The company didn't exactly use those words, but the message is clear

Jun 7, 2013 07:58 GMT  ·  By

Having won the hardware contracts for the latest Sony PlayStation 4, Nintendo Wii and Microsoft Xbox game consoles, Advanced Micro Devices is in a very interesting position.

And by that we mean that it can help lead to a future when developers have no trouble porting games from computers to consoles, or vice versa, as we have briefly mentioned here.

Right now, game companies have to create games in multiple incarnations in order for them to be available on all those media.

Porting is simpler than actually developing the engine and gameplay differently from the ground up, but it still eats resources, and impacts quality.

But now, with AMD’s hybrid processing and graphics hardware everywhere, there is much less need for new coding.

In other words, with AMD SoCs (system-on-chip devices) everywhere, game developers don't need to drop graphical quality or rearrange parts of the game.

Eventually, when smartphones and tablets become even more powerful than they are now, the intercompatibility net might grow to include them.

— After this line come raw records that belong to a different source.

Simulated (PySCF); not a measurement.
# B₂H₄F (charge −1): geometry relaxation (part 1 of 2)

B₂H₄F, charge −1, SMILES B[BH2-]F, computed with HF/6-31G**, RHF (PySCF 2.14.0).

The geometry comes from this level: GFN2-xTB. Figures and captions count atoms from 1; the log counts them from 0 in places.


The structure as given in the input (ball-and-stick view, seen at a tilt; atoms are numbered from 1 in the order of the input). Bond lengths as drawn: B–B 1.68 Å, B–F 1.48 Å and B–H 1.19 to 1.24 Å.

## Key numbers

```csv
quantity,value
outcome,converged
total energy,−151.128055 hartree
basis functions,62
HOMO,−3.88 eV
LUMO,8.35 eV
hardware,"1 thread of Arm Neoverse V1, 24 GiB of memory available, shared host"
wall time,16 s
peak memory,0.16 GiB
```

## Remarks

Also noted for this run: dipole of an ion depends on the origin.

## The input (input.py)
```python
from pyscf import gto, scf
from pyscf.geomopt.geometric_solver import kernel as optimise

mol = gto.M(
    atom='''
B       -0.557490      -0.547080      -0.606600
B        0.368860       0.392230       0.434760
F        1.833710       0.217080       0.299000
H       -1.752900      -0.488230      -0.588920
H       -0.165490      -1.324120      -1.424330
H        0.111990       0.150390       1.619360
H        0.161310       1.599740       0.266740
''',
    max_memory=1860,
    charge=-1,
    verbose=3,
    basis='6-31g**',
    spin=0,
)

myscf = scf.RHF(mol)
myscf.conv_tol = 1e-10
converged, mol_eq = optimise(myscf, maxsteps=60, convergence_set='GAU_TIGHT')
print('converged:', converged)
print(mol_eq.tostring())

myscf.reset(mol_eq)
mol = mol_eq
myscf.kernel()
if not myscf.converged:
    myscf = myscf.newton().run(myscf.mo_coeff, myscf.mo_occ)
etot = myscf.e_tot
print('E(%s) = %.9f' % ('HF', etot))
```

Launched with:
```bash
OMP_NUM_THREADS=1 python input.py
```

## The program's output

“If we can create a gaming experience on the console and client as well as in the cloud… we’re going to build our brand, we’re going to build our market share, we’re going to win,” said Matt Skynner, the corporate vice president of AMD.

“The end goal [is] to create a development ecosystem where first-party games will be written to the games consoles first,” AMD’s Lisa Su said.

We can definitely imagine makers of gadgets like Google Glass, and pretty much everything else that humans can interact with, becoming capable of more or less easily adapting existing games and other software.

Now all we have to wonder is what will happen to people who own a PC with an Intel CPU and/or NVIDIA graphics card. Since a lot of games are designed for the PC first, the impact will be minimal there. It will make it harder to port the titles to AMD-based consoles though.